This was originally posted to Facebook this morning. I guess I forgot that I had a blog for a minute.
Everyone is freaking out about Net Neutrality. It’s a pretty big deal, so I understand.
People are sharing this picture of internet pricing in Portugal and saying that Portugal doesn’t have Net Neutrality. (www.businessinsider.com/net-neutrality-portugal-how-america…) Portugal DOES have Net Neutrality, though. It’s just that they have found loopholes to get around bits of it. Does anyone think our ISPs are above lobbying for loopholes?
I did some very cursory searching and I was not able to find an real apples-to-apples comparison between countries with and without Net Neutrality. Only China and Russia seem to be without Net Neutrality and the internet in both countries is very, very not neutral because of the government. (https://www.thisisnetneutrality.org/, https://en.wikipedia.org/wiki/Net_neutrality)
Although I think having pricing tiers for more bandwidth is annoying and I don’t want to pay more just so I can enjoy Netflix, that isn’t a sufficient argument for me to support Net Neutrality (NN). Revenue management via price discrimination is something we accept in many, many contexts and it can be annoying, but it’s ultimately a good means of managing scarce resources in a free market and it usually results in overall lower prices. Take a look at the history of airline ticket price regulation and you get a good picture of what bad price controls can really do. (TLDR: Prices fell over 50% in 30 years post-deregulation of those prices.)
NN advocates say, though, that bandwidth is not truly scarce in the same way that seats on an airplane are scarce. I would counter that by simply saying that the difference is one of scale, not of kind. The incremental cost of one hundred users streaming Netflix all at once is not that big to an ISP, yes, but that’s akin one passenger on an airplane carrying an infant with them on a flight. No big deal. But if one passenger tried to bring their adult child, that would be a big deal… just as if a million people all streamed Netflix at once. Adding bandwidth to a network can often be a time-consuming and expensive process. So, there really is an element of scarcity at play in considering bandwidth and network capacity.
I think people should also recall that we only got NN in 2015. The thing that I find MOST obnoxious from that time is that carriers were not transparent about the throttling they were doing. They hid their practices from their customers and I would argue that constitutes fraud… not a failure of neutrality.
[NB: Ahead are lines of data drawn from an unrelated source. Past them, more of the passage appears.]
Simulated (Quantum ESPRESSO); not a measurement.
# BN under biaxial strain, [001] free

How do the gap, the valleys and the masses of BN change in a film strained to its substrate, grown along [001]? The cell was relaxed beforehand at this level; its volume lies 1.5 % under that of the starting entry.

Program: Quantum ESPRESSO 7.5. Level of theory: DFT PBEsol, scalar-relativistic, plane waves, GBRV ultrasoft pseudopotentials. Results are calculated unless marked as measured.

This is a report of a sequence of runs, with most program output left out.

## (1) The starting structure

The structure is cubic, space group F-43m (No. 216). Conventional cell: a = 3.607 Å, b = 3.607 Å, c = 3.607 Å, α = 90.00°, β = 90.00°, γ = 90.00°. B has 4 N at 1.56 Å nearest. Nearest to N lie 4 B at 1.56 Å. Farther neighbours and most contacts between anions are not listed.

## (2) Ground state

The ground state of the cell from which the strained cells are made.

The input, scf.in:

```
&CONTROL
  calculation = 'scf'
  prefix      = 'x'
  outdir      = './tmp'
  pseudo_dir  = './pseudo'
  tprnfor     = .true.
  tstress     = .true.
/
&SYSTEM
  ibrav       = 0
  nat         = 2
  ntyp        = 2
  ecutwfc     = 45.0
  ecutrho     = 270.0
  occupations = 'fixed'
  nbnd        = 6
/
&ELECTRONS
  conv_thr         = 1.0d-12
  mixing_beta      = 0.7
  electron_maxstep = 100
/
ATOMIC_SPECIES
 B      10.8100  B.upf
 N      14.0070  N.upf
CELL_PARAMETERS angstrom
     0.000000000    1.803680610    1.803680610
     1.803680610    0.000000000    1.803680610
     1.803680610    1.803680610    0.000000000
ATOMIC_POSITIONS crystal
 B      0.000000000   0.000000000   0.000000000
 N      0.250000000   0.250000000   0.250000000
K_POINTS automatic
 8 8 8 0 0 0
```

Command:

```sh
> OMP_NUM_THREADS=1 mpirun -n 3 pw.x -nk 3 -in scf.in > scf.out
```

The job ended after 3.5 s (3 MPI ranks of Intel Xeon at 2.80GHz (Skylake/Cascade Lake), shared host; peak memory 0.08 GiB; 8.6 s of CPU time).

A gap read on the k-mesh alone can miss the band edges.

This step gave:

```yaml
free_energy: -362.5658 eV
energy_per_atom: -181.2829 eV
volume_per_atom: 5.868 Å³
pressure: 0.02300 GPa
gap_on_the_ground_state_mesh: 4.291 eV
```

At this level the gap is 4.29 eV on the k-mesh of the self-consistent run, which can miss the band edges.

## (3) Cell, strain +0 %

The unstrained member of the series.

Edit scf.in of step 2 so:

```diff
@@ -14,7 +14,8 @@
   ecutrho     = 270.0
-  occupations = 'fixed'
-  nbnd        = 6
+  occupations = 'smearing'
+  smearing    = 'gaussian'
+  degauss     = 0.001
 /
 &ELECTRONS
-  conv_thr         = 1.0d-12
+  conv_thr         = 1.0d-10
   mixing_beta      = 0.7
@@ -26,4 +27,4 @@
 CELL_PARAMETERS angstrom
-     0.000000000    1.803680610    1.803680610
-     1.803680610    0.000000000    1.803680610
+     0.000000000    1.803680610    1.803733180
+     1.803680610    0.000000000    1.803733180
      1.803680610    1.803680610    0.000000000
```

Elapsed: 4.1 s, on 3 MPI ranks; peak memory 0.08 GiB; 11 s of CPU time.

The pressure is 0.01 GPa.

Another argument that I’ve heard made in favor of NN is that it means ISPs could pick winners and losers of free speech. They could, theoretically, block or throttle traffic to destinations that they deem offensive. At the moment, I don’t think that’s a real problem for anyone but nazis and the extreme right-wing, which is our bogeyman du jour. (I don’t agree with those people, but I am disturbed by the number of people calling for them to be blocked by platforms like Google and Facebook. That IS the prerogative of those companies, but that power is a double-edged sword and I’d really rather they not wade into picking ideological winners and losers. What if they start blocking me?)
It seems like a greater concern that these companies would ease/block traffic according to their business partnerships. What if Walmart makes a partnership with Comcast and when I type in amazon.com they inject a pop-up asking me to go to walmart.com instead? And if I say ‘no’ and try to go to Amazon, they make it REALLY slow? That would suck.
I do not like for the government to interfere with trade at all. I think they should vigorously prosecute fraud and other such criminal activity but otherwise leave consensual trade practices — including price discrimination — alone.
Here’s the problem, though: The government is already involved in regulating the telcos and ISPs and cable providers. A LOT. In many cases, the government has granted them geographic monopolies in exchange for some regulations.
So, Net Neutrality is another rule on top of a mountain of rules that are already in place… which include rules that give these carriers a very deep foothold in our internet infrastructure.
Just look at the regulatory issues that Google has faced (No, municipal interference is not the only hurdle they’ve faced, but it is a significant one.) in trying to expand their Google Fiber offering.
I think there’s an analogous situation with immigration here.
Some oppose immigration because some immigrants add weight to our tax-funded social infrastructure via claims on various welfare programs. So, those people say we should stop immigration. Others say the problem isn’t with immigrants, but with those welfare programs. Those people say we should be more open with our immigration policy and address the problems with welfare.
I fall into the latter camp with that particular argument.
With Net Neutrality, some say until we address the unnaturally uncompetitive advantage that these companies have, we should have Net Neutrality. Others say that the issue is with those monopolies, then and not with the practice of price discrimination and so we don’t need Net Neutrality.
I am slightly more sympathetic to the former argument there because unlike with immigration and welfare, the issues of Net Neutrality and the monopolies granted to the cable companies and telcos are closely related to one another.
I don’t see us getting rid of the controls our government has over our ISPs/telcos/cable companies and more than I can see the government getting rid of welfare programs. The thing with regulations and controls like this is that for as much fuss goes into enacting them, they almost never really go away. Did you know we STILL have major parts of the Patriot Act still going? Congress even renewed parts of that beast in 2015. So, yeah.
So, the question becomes one of how to make the best of an already bad situation.
I hate the very idea of Net Neutrality so much. It goes against not only my moral and political ideals, but my understanding of economics and business. I hate how so many of the arguments in favor of it rely on appeals to my individual interests as a consumer (“You’ll pay more!”) rather than appealing to my sense of fair play for everyone involved — including the ISPs. And I really don’t like how so many people conflate state power and economic power.
But Net Neutrality may be the best way to move forward until we can start to address the more fundamental problems with the way our government is involved in these businesses.
I’m not 100% certain and I can see how thoughtful people who start with the same basic premises that I have could arrive at different conclusions here.